Ryanair has been forced to cancel flights today affecting around 4000 passengers in Ireland, and many more in the UK and other countries as it’s Irish pilots stage a second 24-hour walkout.
The budget airline cancelled flights to and from the UK from Ireland, particularly routes that would allow passengers to rebook or find alternative flights and apologised to its customers who were caught up in the industrial action.
99% of Ryanair pilots in the Irish Airline Pilots Association voted to strike and the union issued a statement saying: “The Irish Airline Pilots’ Association (IALPA) branch of Fórsa today (Thursday) gave notice that it intends to stage two further one-day pilot strikes in Ryanair commencing at 1 am on Friday 20th July, and at 1 am on Tuesday 24th July.”
In response, Ryanair said on Twitter: “We apologise to these 4000 Irish customers whose flights were cancelled (and re-accommodated/refunded) due to today’s 2nd unnecessary strike by less than 25% of our Irish pilots (who earn €150,000 – €200,000 p.a.) over ‘seniority and base transfer’ proposals which they can’t explain and which don’t even affect them.
“We call on FORSA to cancel the 3rd strike (next Tue 24th) which is supported by less than 25% of our Irish pilots.
“Our pilots should resolve these issues through our working group and not disrupt any more customer holidays.”
The Irish Pilot’s strike, however, is small in compared to the Industrial Action the airline is facing next week when cabin crew across Belgium, Portugal and Spain walk out for 48 hours on 25th & 26th July.
The cabin crew strike could affect hundreds of flights across Europe as the summer holidays get underway.
Know your rights.
As Ryanair is a European airline, if your flight is cancelled then Under EU Law you are entitled to take an alternative flight with the Ryanair to your destination, or cancel your flight and claim a full refund. If the alternative isn’t suitable, then Ryanair is legally obliged to book you on a comparable flight with them or an alternative airline. This known as rerouting and even if that flight costs Ryanair more, they cant pass that cost on to you.
Last year, when Ryanair cancelled thousands of flights when crew holidays left it short of available pilots, the CAA publically stated that Ryanair was misleading customers by not offering, or saying they weren’t required, to reroute customers on alternative airlines.
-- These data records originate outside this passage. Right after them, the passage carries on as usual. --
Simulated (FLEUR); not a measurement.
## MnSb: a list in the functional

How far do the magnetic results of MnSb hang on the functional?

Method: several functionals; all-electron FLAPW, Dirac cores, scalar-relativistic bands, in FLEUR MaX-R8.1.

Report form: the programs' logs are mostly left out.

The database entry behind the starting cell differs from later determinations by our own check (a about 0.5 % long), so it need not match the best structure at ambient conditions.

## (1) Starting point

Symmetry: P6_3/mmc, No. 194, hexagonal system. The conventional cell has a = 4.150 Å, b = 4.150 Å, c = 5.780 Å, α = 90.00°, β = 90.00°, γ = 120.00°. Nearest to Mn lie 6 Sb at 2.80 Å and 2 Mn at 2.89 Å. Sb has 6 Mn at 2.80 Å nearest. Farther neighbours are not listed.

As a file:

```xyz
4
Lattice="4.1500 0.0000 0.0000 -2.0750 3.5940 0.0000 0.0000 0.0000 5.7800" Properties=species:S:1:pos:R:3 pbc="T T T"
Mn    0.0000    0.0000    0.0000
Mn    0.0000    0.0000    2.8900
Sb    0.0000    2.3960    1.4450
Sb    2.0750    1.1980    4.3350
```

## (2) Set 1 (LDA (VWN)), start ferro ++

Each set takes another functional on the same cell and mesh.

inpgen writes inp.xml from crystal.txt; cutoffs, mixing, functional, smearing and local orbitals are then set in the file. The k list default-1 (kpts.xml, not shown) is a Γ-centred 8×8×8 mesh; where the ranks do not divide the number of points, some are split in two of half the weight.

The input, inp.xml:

Speaking at the time, the Civil Aviation Authority’s Chief Executive, Andrew Haines, said: “There are clear laws in place, which are intended to assist passengers in the event of a cancellation, helping minimise both the frustration and inconvenience caused by circumstances completely out of their control.
We have made this crystal clear to Ryanair, who are well aware of their legal obligations, which includes how and when they should reroute passengers, along with the level of information it provides its passengers.”